Another issue I have with Korten’s book comes from his integration of religious views into his proposed solution. He develops a hierarchy of culture and consciousness that implies that the highest form of being is spiritual . His fourth order, Cultural Consciousness, has all the elements necessary to build a society that is consistent with the Earth Charter‘s principles. Including a fifth order, Spiritual Consciousness, seems to suggest that somehow spiritual people are at a higher level than non-spiritual people.
I like that Korten doesn’t buy the idea that we are now living in a democracy that is far advanced from the autocratic rule of kings (and queens): there was a transition from “imperial rule by the power of the sword to imperial rule by the power of money” (p. 140). Korten’s writing about the money system is clear and does not avoid naming the issues: That publicly traded corporations are now yielding the power that kings used to have (and then some), keeping Empire alive and well.

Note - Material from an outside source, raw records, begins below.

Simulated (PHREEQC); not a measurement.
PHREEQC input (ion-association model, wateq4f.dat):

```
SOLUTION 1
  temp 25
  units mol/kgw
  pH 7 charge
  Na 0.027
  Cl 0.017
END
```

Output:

I also agree with Korten when he bemoans that our current democracy lacks the “expansive view [of Athenian democracy] on questions relating to human perfectibility, the good society, civic participation, and the role of the state in supporting each individual in achieving the qualities of wisdom and moral judgment that are foundations of the more robust and mature democracy” (p. 155). A mature society cannot be made up of immature citizens who do not participate in society building.
Korten lost most credibility in my eyes, though, when he makes an intellectual feat of trying to lessen the tension between religion and science by suggesting a compromise solution between creationists and evolutionists. He claims, without giving any evidence, that there are “a considerable number of scientists and theologians [who] hold positions all along the continuum between these extremes” (p. 257). First, evolution is not an extreme. It is not in opposition to creationism. Creationism is not a scientific theory. Evolution is a scientific theory, well supported by a lot of evidence. Second, claiming that a “considerable number of scientists” are non-evolutionists is contradicted by the facts. Of all U.S. scientists, only about 5% are creationists, 95% evolutionists (1991 Gallup Poll). Worldwide, creationist scientists make up less than 1%. Hardly a “considerable number”…
Korten then proceeds to present intelligent design (ID), with a twist, as a viable alternative theory to evolution. He observes that most ID supporters view the creator who supposedly set evolution in motion as extrinsic, apart from his creation. Instead, Korten suggests, “creation may be the manifestation of a creative intelligent consciousness intrinsic to all being, and most particularly to all life” (257). Support for his idea, as Korten points out, comes from religious mystics, not from science. In fact, Korten ignores that ID, no matter what you call the “designer,” has no evidence. It is simply a clever reformulation of creationism, which exploits a gap in current scientific knowledge. The National Academy of Sciences wrote “Creationism, intelligent design, and other claims of supernatural intervention in the origin of life or of species are not science because they are not testable by the methods of science. These claims subordinate observed data to statements based on authority, revelation, or religious belief” (NAS 1999). It appears that Korten’s highest order of consciousness ignores scientific evidence and thus returns to thinking similar to the middle ages, when the earth was flat.
My take-away from the book:
It is dangerous to avoid facing the issues of the Empire, to continue using Korten’s terminology. And, ultimately, Korten’s book does just that. Instead of giving concrete steps we can take to change things, Korten escapes into mysticism and wishful thinking. His website, where I went in hopes of finding like-minded people to start moving toward an Earth Community, lacks any such networking capabilities, which is in stark contrast to Korten’s celebration of the electronic connectedness of all people. Although Korten sees the issues clearly, describes the ways of the Empire with a refreshing candidness, he does nothing to resolve those issues. Instead he tries to paint a delusional picture that everything will be just fine, that we’re already moving in the right direction, that earth and/or the intelligent consciousness will make everything come out alright in the end. That is, in fact, supporting the Empire because we are not doing anything significantly to challenge it.
Korten is doing some wonderful work at Yes Magazine, which documents encouraging developments that show real world alternatives to the workings of Empire. In order to bring about the Earth Community, we need more than that, though. Instead of relying on earth or some sort of mystical consciousness to save us, we better roll up our sleeves and do it ourselves. And that’s where the real short-coming of Korten’s book becomes clear: Nowhere did he address the question of “how:” How do we move from Empire to Earth Community? That is the question I hoped the book would answer but doesn’t and that is where my disappointment in the book comes from.